Most of us can recall a time in school when we just didn’t “get” something. In the third grade, I witnessed a classmate hiding the fact that he couldn’t tell time. The teacher had expected him to do an errand for her and told him to leave his desk at “exactly 1:45.” He had to confess that he hadn’t a clue what that meant. And his past November, I attended an open house event for my niece, Lauren. She stood in the hallway very upset because her construction paper turkey didn’t look at all like her first grade peers or the teacher’s model. I recall her saying, “mine looks like a duck with funny feathers.”
Small matters, right? But not to a child. I am guessing that if I would have asked my third grade classmate how he was feeling when he didn’t know how to tell time or if I would have asked my niece why she was so upset about her turkey the answer would have been the same: “Less than brilliant” or “I am ashamed.”
“Not getting it” happens to every child. What we want is for them to bounce back, to not lose confidence in themselves as capable learners. Our faith in them helps, of course. So does having their teacher’s support. But there’s something else that can restore a child’s sense of competence, and this old-fashioned remedy is always effective, even when a child does not let you in on a discouraging experience.
Simply give the children in your care the chance to play every day. It has to be real play, though, where a child decides what to do and how to do it! In play, children set their own challenges and find out they can succeed. Children usually choose tasks that challenge them, but aren’t overwhelming.
When children are playing, they don’t worry about failing. Play, after all, is supposed to be fun. And you don’t get evaluated on fun. What’s more, because play is a no-risk situation, children often find themselves attempting more and more. In play, children try out new skills and discover they can perform at a higher level.
When they’re playing, children can pretend that they’re the ones in charge. Instead of being told when to get on the school bus, a child can be the driver. Instead of having to finish their vegetables at a meal time, a child can become the cook. Instead of taking a test, an older child may play school and be the teacher. Play builds self confidence. In play, children put aside feelings of being powerless and experience being capable.

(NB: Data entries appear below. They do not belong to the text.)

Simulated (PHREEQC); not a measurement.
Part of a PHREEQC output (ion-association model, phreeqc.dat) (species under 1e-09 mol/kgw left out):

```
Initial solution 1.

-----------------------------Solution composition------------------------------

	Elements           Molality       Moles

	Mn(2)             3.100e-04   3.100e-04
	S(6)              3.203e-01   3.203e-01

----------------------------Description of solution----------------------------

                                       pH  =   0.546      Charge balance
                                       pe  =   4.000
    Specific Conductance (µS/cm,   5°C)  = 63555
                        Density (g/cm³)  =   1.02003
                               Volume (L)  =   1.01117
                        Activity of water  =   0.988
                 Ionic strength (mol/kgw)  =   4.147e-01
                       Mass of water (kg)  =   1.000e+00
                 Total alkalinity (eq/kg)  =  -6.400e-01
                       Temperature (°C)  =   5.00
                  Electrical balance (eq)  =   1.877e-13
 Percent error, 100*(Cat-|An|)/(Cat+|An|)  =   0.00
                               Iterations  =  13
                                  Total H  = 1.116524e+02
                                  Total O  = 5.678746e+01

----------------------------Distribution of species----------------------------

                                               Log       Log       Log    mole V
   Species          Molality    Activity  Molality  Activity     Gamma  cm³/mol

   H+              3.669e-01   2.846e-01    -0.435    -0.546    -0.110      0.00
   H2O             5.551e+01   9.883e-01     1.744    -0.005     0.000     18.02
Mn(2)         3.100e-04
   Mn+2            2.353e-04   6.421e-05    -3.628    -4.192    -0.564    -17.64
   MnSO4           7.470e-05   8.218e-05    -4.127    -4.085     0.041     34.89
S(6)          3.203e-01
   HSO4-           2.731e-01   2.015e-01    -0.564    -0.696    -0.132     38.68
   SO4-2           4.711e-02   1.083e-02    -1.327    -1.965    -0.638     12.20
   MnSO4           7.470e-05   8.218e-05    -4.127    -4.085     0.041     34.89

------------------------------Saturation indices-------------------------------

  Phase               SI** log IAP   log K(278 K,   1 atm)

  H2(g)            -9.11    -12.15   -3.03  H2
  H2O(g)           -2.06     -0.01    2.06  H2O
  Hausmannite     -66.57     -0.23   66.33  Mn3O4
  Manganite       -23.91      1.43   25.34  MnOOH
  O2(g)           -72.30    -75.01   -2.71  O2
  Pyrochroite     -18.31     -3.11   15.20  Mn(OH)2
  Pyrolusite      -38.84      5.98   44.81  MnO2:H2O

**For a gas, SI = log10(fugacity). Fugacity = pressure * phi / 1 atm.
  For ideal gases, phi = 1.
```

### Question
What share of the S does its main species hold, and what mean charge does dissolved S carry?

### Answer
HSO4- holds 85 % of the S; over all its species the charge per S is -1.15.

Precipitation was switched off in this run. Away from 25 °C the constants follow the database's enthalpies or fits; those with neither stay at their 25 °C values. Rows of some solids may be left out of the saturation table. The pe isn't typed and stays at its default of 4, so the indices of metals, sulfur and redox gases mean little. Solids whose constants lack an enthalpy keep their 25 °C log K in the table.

Give a child in your care the time to play and you will be giving them time to re-charge. A child at play is someone who solves problems, generates new ideas, is curious and creative. A child at play is someone who sets and meets challenges, risks trying out new skills and experiences what it’s like to feel capable and in charge. And sometimes, a child who plays is someone who’s bouncing back from a temporary bout of “not getting it.”